(Gaddafi: 1969-2011 – continued)
GADDAFI: 1969-2011 (2 of 5)
Gaddafi's first concern was political power. He began his book recognizing that conflicts were an everyday reality among people. He described conflicts within a family as often a failure to resolve the problem of authority, and he asked, "What form should the exercise of authority assume? How ought societies to organize themselves politically in the modern world?" He described his Green Book as presenting "the ultimate solution to the problem of the proper instrument of government." It was 100 pages with only 200 words per page.

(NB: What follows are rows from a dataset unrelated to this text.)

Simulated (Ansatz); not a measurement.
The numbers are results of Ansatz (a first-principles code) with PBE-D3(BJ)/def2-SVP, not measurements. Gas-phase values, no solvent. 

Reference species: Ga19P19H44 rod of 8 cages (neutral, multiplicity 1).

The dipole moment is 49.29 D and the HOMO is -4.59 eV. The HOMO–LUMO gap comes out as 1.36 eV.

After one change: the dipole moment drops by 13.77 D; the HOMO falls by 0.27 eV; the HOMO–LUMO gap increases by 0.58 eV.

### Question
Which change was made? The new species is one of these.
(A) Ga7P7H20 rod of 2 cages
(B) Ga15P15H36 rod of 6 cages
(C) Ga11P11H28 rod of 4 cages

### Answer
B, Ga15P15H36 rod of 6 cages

He answered his questions influenced by his tribal and Islamic backgrounds. He saw tribes as brotherhoods. The Prophet Muhammad saw Islam as a brotherhood. Tribes and brotherhoods were supposed to be able to mediate their problems without some other formal political authority. Islam's first caliph was supposed to be a brotherly successor to Muhammad – which is how Gaddafi saw himself. That first caliph, Abu Bakr, first addressed his brothers acknowledging that ultimate power lay with the brotherhood. He had said,
I have been given the authority over you, and I am not the best of you. If I do well, help me; and if I do wrong, set me right.
In his Green Book, Gaddafi denounced contemporary forms of government as always favoring a tribe, economic class or political group and therefore a "defeat of genuine democracy." Gaddafi claimed that all of Libya was one vast tribe, and he wanted a "genuine democracy," which he saw as power distributed to everybody rather than power given to representatives or a parliament. "The most tyrannical dictatorships the world has known have existed under the aegis of parliaments," he wrote. "True democracy exists only through the direct participation of the people, and not through the activity of their representatives."
He rejected political parties because, he said, they represent only a segment of the people while "the sovereignty of the people is indivisible."
Modesty prevented Gaddafi declaring himself caliph (successor to the prophet Muhammad). He saw himself as a brother who happened to be recognized and loved as the guiding light for the new Libya. Government was to be conducted by "popular conferences" and "people's committees."
In his Green Book, Gaddafi described government by people's committees as eliminating violence against any segment of society. "In such a system," he wrote, "if deviation takes place, it is then rectified by a total democratic revision, and not through the use of force."
Moving on to Part Two of Gaddafi's Green Book, he proposed an economic system that is neither "capitalist" nor "communist." He declared against the wage system. He described wage earners as "but slaves to the masters who hire them" – temporary slaves, that is. "The ultimate solution," he wrote, "lies in abolishing the wage-system, emancipating people from their bondage and reverting to the natural laws which defined relationships before the emergence of classes, forms of governments and man-made laws."
Gaddafi spoke of land as "the private property of none." And he wrote,
Allowing private economic activity to amass wealth beyond the satisfaction of one's needs and employing others to satisfy one's needs or beyond, or to secure savings, is the very essence of exploitation.
Gaddafi believed that every family should do its own routine work. "Domestic servants, paid or unpaid," he wrote, "are a type of slave."
In the third and last section, Gaddafi wrote of the "dynamic force of human history." Historic movements are mass movements, and heroes are those who have sacrificed for the masses. He wrote:
The national struggle – the social struggle – is the basis of the movement of history. It is stronger than all other factors since it is in the nature of the human group; it is in the nature of the nation; it is the nature of life itself.